This Blog

This blog is dedicated to explorations of spirit, life, adventure, and people. I hope that it encompasses much more than the actions of people, but rather creates a more complete picture of what it means to be an athlete and a person in the outdoor community.

Saturday, March 12, 2016

Rock Creek Dam

Rock Creek Dam


This is the story of one rapid: The Rock Creek Dam. Back in 2011 we had tremendous floods and the crew in Quincy went looking for high water marks. I remember looking at the Rock Creek Dam, it was spilling over the top and I wondered, “If Boomer were here, would he run it?”. I looked and looked and thought that it might go, but put the idea away in favor of charging much more manageable waves and holes. A few days ago my friend sent me a picture of the same dam, but this time instead of flowing over the top of the dam, the dam had been opened and a massive 14,000 cfs was spilling over it’s gigantic ramp. At first the force of the ramp scared me, then the impact that I might face, then I thought rolling would be the challenge. With each fear came a rationalization, some experience I could use to figure out what this new rapid might feel like. I remembered the transition on Freebird, the 40 footer on Middle Cherry with a reconnect in the middle, and thought the transition on the ramp will be okay. Then when thinking about being flung off the ramp at high speed the rapid I called on was Big Bird, the 50 footer on the SBMF Feather where you basically run a waterfall with a vail so thin it is barely worth being there and figured that the impact couldn’t possible be bigger than that. When I saw the maelstrom at the bottom I thought of surfing the Gutter in Idaho at high flows and rolling in that big wavetrain, and soon I had pieced together enough evidence to believe in the line. So this is what became of it. 

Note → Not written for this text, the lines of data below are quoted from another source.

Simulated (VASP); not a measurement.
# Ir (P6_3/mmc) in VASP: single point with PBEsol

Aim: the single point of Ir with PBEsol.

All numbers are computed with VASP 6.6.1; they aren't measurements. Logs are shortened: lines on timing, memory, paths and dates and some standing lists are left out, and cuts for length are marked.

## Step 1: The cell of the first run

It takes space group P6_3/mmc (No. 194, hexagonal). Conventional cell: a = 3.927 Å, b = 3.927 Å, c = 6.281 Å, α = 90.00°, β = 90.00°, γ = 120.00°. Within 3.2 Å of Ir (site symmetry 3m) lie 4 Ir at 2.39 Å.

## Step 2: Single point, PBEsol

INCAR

I share this process to further explore how we move ourselves forward and piece together experiences to understand and be successful in new experiences. Sometimes we need others to show us the way, sometimes we can piece together old experiences to understand new ones. Either way, we still have to be bold, all the while using our experience and the experience of those around us to minimize risk. We need to be responsible while still pushing ourselves forward.

1 comment:

  1. Nice one Seth. I think they are lowering the gates that far to get sediment to move out of the reservoir at high flow, never though that would make it runnable.